Civil Procedure I

Minimum Contacts

Minimum contacts rule:

  1. Due process requires that if a defendant is not physically present in a forum state that they have certain "minimum contacts" with the state such that the maintenance of the suit does not offend traditional notions of "fair play and substantial justice." International Shoe.
  2. Contacts must be continuous and systematic, not irregular or casual. International Shoe.
  3. Sliding scale test of relatedness of contacts within the forum state to the action. International Shoe.
  4. "Benefits and Burdens" – If they enjoyed benefits of state, they must accept the burdens. International Shoe.
  5. It is essential that the defendant "purposefully avails" himself of the privilege of conducting activities in the forum state, thus invoking the benefits and protections of the forum state. Denckla.
  6. Is the conduct of the defendant and his connection to state such that the defendant reasonably anticipates being haled into forum court? World-Wide Volkswagen.
  7. Contacts must be be the result of defendant's purposeful availment. Others' like unilateral contacts of the plaintiff do not count as contacts for the defendant. World-Wide Volkswagen.
Purposeful Availment

Some intentional act by a party directed toward the forum state by which the party takes advantage of the benefits and privileges of the laws of the state, which justifies the exercise of personal jurisdiction by the forum state's courts over that party.

Alternatives ways of getting purposeful availment exist:

  1. Purposeful availment can be satisfied by purposefully availing of the stream of commerce:

    Stream of Commerce

    Stream of commerce theory permits jurisdiction when the defendant delivers his product into the stream of commerce through a distributor with the expectation that it will be purchased by consumers in the forum state such that he should reasonably anticipate being haled into court there.

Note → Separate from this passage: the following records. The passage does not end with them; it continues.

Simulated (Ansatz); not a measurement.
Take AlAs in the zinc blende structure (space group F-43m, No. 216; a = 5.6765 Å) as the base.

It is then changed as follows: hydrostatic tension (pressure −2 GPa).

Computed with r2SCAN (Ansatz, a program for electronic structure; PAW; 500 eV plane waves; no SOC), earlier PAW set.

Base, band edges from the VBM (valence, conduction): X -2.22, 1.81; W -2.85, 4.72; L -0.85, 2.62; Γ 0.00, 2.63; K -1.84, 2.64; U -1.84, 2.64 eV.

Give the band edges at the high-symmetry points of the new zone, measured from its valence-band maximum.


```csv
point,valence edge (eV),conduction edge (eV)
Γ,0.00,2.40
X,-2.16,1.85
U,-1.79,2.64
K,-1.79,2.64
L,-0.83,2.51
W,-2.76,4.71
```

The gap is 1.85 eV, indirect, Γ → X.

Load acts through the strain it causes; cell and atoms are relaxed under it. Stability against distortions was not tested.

    There are two rules on the sufficiency of stream of commerce:

    1. McIntyre Rule

      In J. McIntyre, Ltd. v. Nicastro, the Supreme Court had a 4/2/3 split on stream of commerce.

      The plurality view was that stream of commerce alone is not enough to constitute purposeful availment.

      Differs from the Asahi Rule, but since McIntyre had no majority, Asahi was not overruled.

    2. Asahi Rule

      In Asahi Metal Industry Co. v. Superior Court, the Supreme Court had a 4/4 split on stream of commerce.

      The plurality view was that stream of commerce alone is enough to constitute purposeful availment as long as the defendant was aware that the final product was being marketed in the forum state.

      McIntyre disagreed with this, but there was also no majority, so Asahi was not overruled.

    Courts will likely begin to lean toward McIntyre rule.

    One must check which rule his jurisdiction is following.

    Fourth Circuit follows McIntyre. However, it accepts that sufficient contacts exist if a defendant "targeted the forum" with it goods.

  2. Websites can also meet the purposeful availment requirement. Music Makers.

    There are three types of Internet activity:

    1. Passive site

      • Only provides information
      • Rarely gives jurisdiction unless the site is specifically directed at another state, i.e. defame person in another state (pretty much the only time it will)
    2. Semi-interactive site

      • Can communicate but not buy or sell
      • Look at the totality of the circumstances to see if there's personal jurisdiction, but if this is the only contact with the forum, it's unlikely to meet due process
    3. Interactive Site

      • Allows two-way communication and order
      • It is a contact that may meet minimum contacts. Repeated sales while knowing location will most likely meet due process

    Music Makers held the standard that it must:

    1. Direct electronic activity into state
    2. Have manifest intent of engaging in business
    3. Be that activity that creates a cause of action
  3. Another alternative to purposeful availment is the effects test:

    Effects Test

    The effects test is an alternative to purposeful availment in some jurisdictions.

    The 4th Circuit (and this class) has three elements to the effects test:

    1. Intentional tort
      • i.e. slander
    2. Plaintiff felt brunt of harm in forum, such that it is the focal point of harm
    3. Defendant expressly aim tortuous conduct at forum such that it is the focal point of tort activity

Minimum contacts rule based on:

  1. Protecting defendant from burden of litigating in distant court
  2. Keeping state from going beyond its limits as a one sovereign in system of sovereigns.